The aspirations of America’s most populous and prosperous state could yet again be a bellwether for the rest of the country in the next two elections. November 2008 is the ballot target date for the California High Speed Rail Authority’s key referendum on funding. If it’s successful, the state will have the nation’s first world-class high-speed rail network. It will also provide a major boost to urban rail projects in California.
Some might be too quick to dismiss these ambitions as another dream in a land of dreamers. After all, Californians, like Texans and Floridians, have had high-speed rail studies since back in the late 1970s. Yet as will be pointed out below, the California approach might hold lessons for other high-speed aspirants.
The authority has already received environmental clearance at a project level for its network, the first for a high-speed rail system in the U.S. Recently, it named its program management team, and has begun the first of the next four phases, getting ready for preliminary engineering and further environmental approval for each of the six regional segments of the 700-mile statewide network.

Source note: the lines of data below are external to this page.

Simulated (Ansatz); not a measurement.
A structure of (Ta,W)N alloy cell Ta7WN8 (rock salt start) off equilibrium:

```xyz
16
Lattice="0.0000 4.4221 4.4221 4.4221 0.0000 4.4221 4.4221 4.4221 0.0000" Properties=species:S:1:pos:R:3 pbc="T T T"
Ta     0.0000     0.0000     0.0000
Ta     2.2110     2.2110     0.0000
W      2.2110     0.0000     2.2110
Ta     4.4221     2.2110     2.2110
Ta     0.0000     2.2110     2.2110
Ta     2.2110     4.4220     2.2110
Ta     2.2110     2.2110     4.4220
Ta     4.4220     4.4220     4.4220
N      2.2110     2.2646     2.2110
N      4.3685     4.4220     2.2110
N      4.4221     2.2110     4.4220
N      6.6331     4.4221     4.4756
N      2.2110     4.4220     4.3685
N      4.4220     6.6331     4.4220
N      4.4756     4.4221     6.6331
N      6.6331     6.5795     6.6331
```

Firsts for U.S., if successful
True, the Northeast Corridor was the first application of high-speed rail in the U.S., but the California project would be the first “very high-speed” system, like those of Spain, France, Germany and Japan, among others. The system will have a top commercial speed of 220 mph, serving the major metropolitan centers of the San Francisco Bay Area, Sacramento, Los Angeles and San Diego, as well as points in between. Studies have estimated that the system could carry as many as 68 million passengers each year by 2020.
The plan is based on proven high-speed steel wheel/steel rail technology long in use in Asia and Europe without serious accident (the recent accident in Germany was a maglev test train), even in earthquake-prone Japan, Taiwan and Korea. To achieve these speeds, the lines would operate on a mostly dedicated, fully grade-separated track with security fencing, surveillance systems and intrusion detection.
Because the program will provide a level of rail service technology not yet available in the U.S., many components of the project will require departures from existing American standards. Moreover, the project will incorporate international rolling stock, control systems, special structural design techniques and project delivery techniques that will need the approval of state and federal regulators. Last, but perhaps most difficult, the authority will need voter approval for a $10 billion bond issue that helps fund the project price tag, which could run as much as $40 billion over the next three decades.
Officials know these are huge challenges and that key to sustaining and building the political support needed for a successful bond measure two years from now will be racking up progress that shows immediate benefits. Like urban rail projects, future build-outs are politically more feasible when the first segments are successful.
Accordingly, the authority plans to make immediate alignment upgrades that will benefit existing commuter and inter-city rail service to improve safety and relieve corridor congestion through signaling and other improvements. Then, the project will work with local authorities again to upgrade electrification of existing commuter and inter-city rail service to improve air quality, increase speed and also to be compatible with full 220 mph high-speed service.
By deploying an implementation strategy that uses the experience of similar programs around the world — successes as well as mistakes — the California authority hopes to minimize project and political risk while showing measurable progress. The plan calls for environmental “records of decision” on all six of the regional segments of the system by the end of 2009. And because work will be performed concurrently throughout the state, some segments will likely be completed earlier than others. Immediately after the November 2008 bond referendum is passed, the authority will be ready to go with several “early construction packages” on segments that received earlier environmental clearance.
Thus, in this way, California’s high-speed program will be not only a triumph of fast technology but a lesson in fast-tracking complex projects with regional synergies. It will build incrementally the political buy-in as it constructs the system.